Summary: SBC and Verizon do not want to have to provide their new video over IP services to all homes in an area the way cable companies do. SBC calls it a "sound business decision" while Massachusetts Representative Ed Markey calls it "redlining."
Verizon, SBC warned on 'redlining'
From Dallas Morning News,
Verizon
Communications Inc. and SBC Communications Inc. were warned by a U.S.
lawmaker that they may face consequences if they sell new television
services only in “affluent” areas.
“It is particularly troubling
that SBC and Verizon have deployment plans that skip over or avoid the
very communities in their service territories which could most benefit
from an affordable alternative in the marketplace,” Massachusetts
Representative Ed Markey, the ranking Democrat on the House
telecommunications and Internet subcommittee, said today.
Verizon
and SBC, the two largest U.S. local-telephone companies, are installing
fiber-optic cable to offer TV service to 21 million customers in
competition with cable-TV operators such as Comcast Corp. Markey said
he’s concerned the companies will be slow to make the service available
in low-income areas. He was speaking at a hearing over what government
rules should apply to phone carriers intent on bringing video to homes.
“Any
sound business decision has to be made based on the needs of the
marketplace and the market’s response to these services,” Lea Ann
Champion, SBC’s senior executive vice president for Internet-Protocol
operations and services, said under questioning about when the company
would install fiber to reach the other half of its 36 million
households.
Shares of San Antonio-based SBC fell 17 cents to
$23.03 as of 2:05 p.m. in New York Stock Exchange composite trading.

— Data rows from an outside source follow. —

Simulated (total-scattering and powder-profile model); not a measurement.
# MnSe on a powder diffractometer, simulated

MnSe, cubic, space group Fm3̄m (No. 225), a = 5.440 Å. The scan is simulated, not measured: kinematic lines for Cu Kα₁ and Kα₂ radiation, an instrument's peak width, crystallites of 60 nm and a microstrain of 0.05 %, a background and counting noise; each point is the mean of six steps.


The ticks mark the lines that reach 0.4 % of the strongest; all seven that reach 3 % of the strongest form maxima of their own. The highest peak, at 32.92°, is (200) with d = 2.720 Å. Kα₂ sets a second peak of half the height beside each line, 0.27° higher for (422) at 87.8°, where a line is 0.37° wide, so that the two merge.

Shares of New York-based Verizon fell 41 cents to $33.74.
No ‘Redlining’
Markey cited requirements that cable-TV companies serve all households in a franchise area.
“I
want your commercial interest and the public interest to rhyme, and
today, it has yet to do so, and that is your challenge in the years
ahead,” Markey told Champion. “Otherwise, I think you’re not going to
have the reception you want from this committee.”
Champion said SBC is open to rules for carrying non- commercial programming, as satellite-TV companies are required to do.
Seidenberg
said at a March 2 House Energy and Commerce Committee hearing that the
suggestion that Verizon avoids serving less-desirable customers, a
practice known as “redlining,” is “offensive to me because that’s not
the way we do business. We deploy our technology, we don’t redline.”
The company has said its TV plans are being hampered by the need to get permission from individual cities.